When developing web and mobile applications with JavaScript, it’s very likely that you will run into situations where you need to find elements in array A but not in array B, such as:
- eCommerce websites often use this operation to find the products that are in stock but not in the user’s shopping cart. This helps to display the available products to the user and avoid any confusion.
- A social network that suggests friends or suggests posts or videos
- Online games use this operation to find the game items that a user has and the items that they don’t have.
- Educational websites use this operation to filter out the courses that a user has already enrolled in from the list of available courses. This helps to recommend new courses to the user and keep them interested in learning.
This example-based, practical article will show you a couple of different ways to find out which elements are present in a given array but do not exist in another array in JavaScript. Let’s roll up our sleeves and begin!

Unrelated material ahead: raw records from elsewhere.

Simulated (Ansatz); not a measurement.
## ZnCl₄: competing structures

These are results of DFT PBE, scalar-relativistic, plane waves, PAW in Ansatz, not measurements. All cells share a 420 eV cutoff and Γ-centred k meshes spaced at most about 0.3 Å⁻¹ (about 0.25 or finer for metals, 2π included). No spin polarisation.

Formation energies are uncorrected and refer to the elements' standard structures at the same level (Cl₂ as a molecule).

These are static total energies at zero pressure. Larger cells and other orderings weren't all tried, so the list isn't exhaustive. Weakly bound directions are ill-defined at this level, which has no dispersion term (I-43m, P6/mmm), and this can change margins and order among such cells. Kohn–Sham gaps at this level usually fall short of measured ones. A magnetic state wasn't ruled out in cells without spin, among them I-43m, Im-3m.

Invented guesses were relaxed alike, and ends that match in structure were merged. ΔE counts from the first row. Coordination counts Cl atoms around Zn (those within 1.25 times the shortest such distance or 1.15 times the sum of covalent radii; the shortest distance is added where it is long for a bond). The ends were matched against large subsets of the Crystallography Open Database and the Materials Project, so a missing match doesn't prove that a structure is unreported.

Using the filter() and includes() methods
The filter() method is used to filter out elements from an array based on a condition while the includes() method is used to check whether an element exists in an array or not. By combining these two methods, we can easily find elements that are present in array A but not in array B.
Example:
const A = [1, 2, 3, 4, 5];
const B = [2, 4, 6];
const result = A.filter(x => !B.includes(x));
console.log(result);
Output:
[ 1, 3, 5 ]
See also: Checking if an array contains a given object in JavaScript
Using the reduce() and some() method
n the example below, we use the reduce() method to iterate over each element in array A and check if it is present in array B using the some() method. If an element is not present in array B, then we add it to an accumulator array:
const A = [1, 2, 3, 4, 5];
const B = [2, 4, 6];
const result = A.reduce((acc, curr) => {
if (!B.some((elem) => elem === curr)) {
acc.push(curr);
}
return acc;
}, []);
console.log(result);
Output:
[ 1, 3, 5 ]
The some() method returns true if at least one element in the array passes the test implemented by the provided function. In our example, we use it to check if the current element in array A is present in array B. This approach can be a little bit less readable than using the filter() and includes() methods.
Using loops
In the following example, we loop through array A and check if each element is present in array B. If an element is not present in array B, then we add it to the result array. The two nested loops check each element in array A against each element in array B:
const A = [1, 2, 3, 4, 5];
const B = [2, 4, 6];
const result = [];
for (let i = 0; i < A.length; i++) {
let found = false;
for (let j = 0; j < B.length; j++) {
if (A[i] === B[j]) {
found = true;
break;
}
}
if (!found) {
result.push(A[i]);
}
}
console.log(result);
Output:
[ 1, 3, 5 ]
Using loops is less efficient than using built-in array methods like filter() and includes() when dealing with large arrays. The time complexity of the loop approach is O(n^2), while the time complexity of the filter() and includes() approach is O(n). However, you will be fine if your arrays aren’t too big.
Using the Set object and the filter() method
Another possible way to find elements in array A but not in array B using JavaScript is to use the Set object and the filter() method on arrays.
Example:
const A = [1, 2, 3, 4, 5];
const B = [2, 4, 6];
const setA = new Set(A);
const setB = new Set(B);
const result = Array.from(setA).filter(x => !setB.has(x));
console.log(result);
Output:
[ 1, 3, 5 ]
The Set object lets you store unique values of any type. The has() method returns a boolean indicating whether an element exists in a set or not.